Chinese `stole all nuclear secrets'

Espionage: Devastating report reveals that for 20 years Peking agents stripped America of weapons technology
THE POLITICAL storm brewing over Washington since the first disclosures of Chinese spying six months ago broke yesterday with release of the Cox report, a 700-page catalogue of deceit and theft that said Peking's nuclear- weapons expertise is "on a par" with that of the US. Peking could begin testing the first of its advanced nuclear weapons as early as this year, with deployment by 2002.

The report said China engaged in systematic espionage over 20 years, culling top-secret information on all seven nuclear warheads in the US ballistic-missile arsenal and the neutron bomb, not yet deployed. Stolen secrets included the blueprint for the W-88 miniaturised warhead, which allows a missile to be armed with multiple warheads.

The report also said at least some of the 3,000 Chinese corporations operating in the US, some connected to the Chinese army, were a front for unauthorised technology exports. US companies may not be aware of the extent of Chinese spying and many "are generally unprepared for the reality of doing business in the People's Republic of China". China's "appetite for information and technology appears to be insatiable", the report concluded. The leader of the Republican majority in the Senate, Trent Lott, led critics of the Clinton administration in saying the thefts were the most damaging foreign espionage effort since the Second World War, if not in US history.

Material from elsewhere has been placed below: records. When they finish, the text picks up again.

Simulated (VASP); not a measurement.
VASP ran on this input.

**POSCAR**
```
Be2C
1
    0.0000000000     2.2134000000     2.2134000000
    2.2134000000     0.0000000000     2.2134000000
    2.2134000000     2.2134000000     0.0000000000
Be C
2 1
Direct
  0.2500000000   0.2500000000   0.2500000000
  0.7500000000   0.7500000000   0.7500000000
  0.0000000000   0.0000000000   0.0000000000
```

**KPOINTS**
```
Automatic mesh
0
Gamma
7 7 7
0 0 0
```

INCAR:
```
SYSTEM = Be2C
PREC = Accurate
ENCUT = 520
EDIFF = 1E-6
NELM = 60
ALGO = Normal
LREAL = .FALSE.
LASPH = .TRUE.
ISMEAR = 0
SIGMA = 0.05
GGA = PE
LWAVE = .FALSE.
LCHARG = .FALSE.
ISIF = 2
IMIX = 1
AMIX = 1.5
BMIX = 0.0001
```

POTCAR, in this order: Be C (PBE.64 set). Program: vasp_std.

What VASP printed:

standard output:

The report acknowledged that, while "central" to China's acquisition of US nuclear secrets, spying was not the only method used. Information "is obtained through espionage, rigorous review of US unclassified technical and academic publications and extensive interaction with US scientists and the Department of Energy Laboratories". The report also blamed "a major counter- intelligence failure at the national laboratories" and lax security at Chinese launch sites for US satellites.

The Energy Secretary, Bill Richardson, whose department oversees the national laboratories, said he had taken "enormously aggressive action to deal with the problem" and many of the findings were outdated. "I can assure the American people that their secrets are now safe at the labs."

He accused opponents of the administration of "over-sensationalism".

"Not every allegation is a proven fact," he said. "There is no evidence of a wholesale loss of information."

Some of the report's strongest criticism was of two commercial US satellite companies, Loral and Hughes, accused not only of poor security on the ground but also of systematically breaching export regulations.

Among the report's 38 recommendations was to place controls on such defence- sensitive ventures in China.

The special congressional committee was set up a year ago under the Republican representative from California, Christopher Cox, to investigate US-China relations after allegations that China tried to buy influence during the last presidential election campaign. In the event, its findings on funding were inconclusive, and its focus switched to spying.

While the cumulative effect of the findings amounted to an indictment of Chinese deception, experts differed on how much national security had suffered. The most pessimistic view was that US nuclear security had been hopelessly compromised. A more sanguine view from Democrats and part of the scientific establishment was that China's record of using foreign technology was not good and that US nuclear weapons superiority remained - as Mr Richardson put it - "overwhelming".

President Bill Clinton said the administration accepted most of the report and was already implementing its recommendations. But his policy of "constructive engagement" - which Republicans see as the root of the problem - should continue, as it had produced benefits for US national security, including China's decision to sign the Test-Ban Treaty.

The political shock in Washington was dulled by the fact that the most heinous claims were already in the public domain, having been leaked to the US media in the four months between its completion and release for publication.

In Peking, the government condemned Washington's accusations as "groundless" and coming from those who "harbour deep prejudice and hostility" towards China. The report was fuelled by "ulterior motives", said China's foreign ministry spokesman. These included America's need to divert attention from the 7 May Nato bombing of the Chinese embassy in Belgrade, he said.

However, the question remains whether China can afford a sharply deteriorating relationship with the US. Foreign investment on the mainland is falling, exports are down, and Peking desperately needs US technology and investment.

What Cox Says Excerpts from the US Congressional report on Chinese espionage aimed at US nuclear secrets and satellite technology:

"The People's Republic of China has stolen design information on the United States' most advanced thermonuclear weapons ... The Select Committee judges that China's next generation of weapons will exploit elements of stolen information ... Chinese penetration of our labs spans at least the past several decades and almost certainly continues today."

"These thefts of nuclear secrets enabled China to design, develop and successfully test modern strategic nuclear weapons sooner than would otherwise have been possible, [giving China] information on a par with our own."

"The stolen information includes classified information on ... every currently deployed warhead in the US ballistic missile arsenal ... It also includes classified design information for an enhanced radiation weapon [the `neutron bomb'], which neither the US, nor any other nation, has yet deployed."

"The Select Committee has found that the primary focus of this long- term, ongoing intelligence collection effort has been on the following nationalweapons laboratories: Los Alamos; Lawrence Livermore; Oak Ridge; Sandia."

"With the stolen US technology, China has leapt, in a handful of years, from Fifties-era strategic nuclear capabilities to the more modern thermonuclear weapons designs. These modern thermonuclear weapons took the United States decades of effort, hundreds of millions of dollars and numerous nuclear tests to achieve."